I want share some discoveries, thoughts and seek some feedback today. Karine Joly of collegewebeditor has a couple new and important articles. In Should higher ed institutions use social working websites, she interviews Facebook expert Fred Stutzman who explores the growing importance — and pitfalls — of sites like myspace and facebook in the marketing and recruiting process.

Her article 5 rules to market your university to prospective students using Facebook, MySpace and other social networking websites hit home to me as did invade a student’s space. She was a work study student of mine and had agreed that we could communicate on facebook. A couple weeks later she very politely suggested we go back to email, adding that “I prefer it,” so I knew that I was very out-of-place on her friend list.

Read the articles. They’re informative and helpful.

Technorati has acquired a company called Personal Bee says “the Bee platform will help expand Technorati’s Conversational Marketing System, our product that helps brands to engage their audience and enter the global conversation. . . “

Sifry describes the site as “a media collection platform that enables the each of us to curate and publish our own personal sites around topics, issues, or anything else we choose. It lets anyone (that means you) create and update collections of interesting citizen and mainstream media, publish them to a personal or public page, and start a following. . . .

“It’s all about democratizing the media. Social media has always been social for the people creating it, and now the people consuming it will get to join the fun. Anyone can be a publisher without having to write a blog, create a video, or anything else. All of us, the people formerly known as the audience, can create and publish collections of many forms of media, and attract our own audience if we choose.”

I checked out the site and it has large potential for folks in marketing and PR. For example, it looks like I could create a page and post Karine’s article, Dave’s article, the latest from Director Tom or even Lonely Girl 15. So, if I understand Personal Bee, as a consumer of these articles, I can collect them and publish them pretty much as my own e-newspaper so you have everything on one site instead of publishing them as links in this blog.

So Dave, or Ted Shelton, founder of Personal Bee, correct me if I’m wrong. This is one of those sites that feels exciting if used right. I’d like others to take a look at it and send in your comments, thoughts and ideas.

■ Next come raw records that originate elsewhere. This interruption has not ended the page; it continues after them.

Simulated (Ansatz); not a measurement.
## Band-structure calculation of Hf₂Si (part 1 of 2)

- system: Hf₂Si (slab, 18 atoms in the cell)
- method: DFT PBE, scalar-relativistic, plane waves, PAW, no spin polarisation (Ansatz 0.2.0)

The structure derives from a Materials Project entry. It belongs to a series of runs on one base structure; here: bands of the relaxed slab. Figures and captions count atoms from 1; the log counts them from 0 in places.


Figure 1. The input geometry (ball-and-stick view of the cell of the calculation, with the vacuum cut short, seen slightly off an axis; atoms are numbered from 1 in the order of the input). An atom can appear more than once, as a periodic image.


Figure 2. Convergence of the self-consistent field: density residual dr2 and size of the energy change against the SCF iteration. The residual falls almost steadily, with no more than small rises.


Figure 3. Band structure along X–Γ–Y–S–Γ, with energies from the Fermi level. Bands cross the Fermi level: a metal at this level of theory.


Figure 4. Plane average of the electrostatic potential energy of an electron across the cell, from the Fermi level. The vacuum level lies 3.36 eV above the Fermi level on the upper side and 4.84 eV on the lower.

The key here is that creators and consumers can become publishers and grow their own audience.

Cool.

Categories: collegewebeditor

Bob Johnson and Market Clutter

April 12, 2007 · Leave a Comment

I subscribed to Bob Johnson’s blog a couple months ago but didn’t pay much attention to it until a few days ago when a new posting showed up.

I started to skim his latest article on marketing clutter. One hour and 10 hyperlinks later, my brain was full. What I like about Bob’s blog and newsletter is that he focuses on higher education but doesn’t limit himself. He steps outside and looks at what marketing folks in other fields are doing.

For years (hmm, decades) higher education marketing and advertising have been pretty stale. Conservative administrations and copying each other pretty much guarantees dullness.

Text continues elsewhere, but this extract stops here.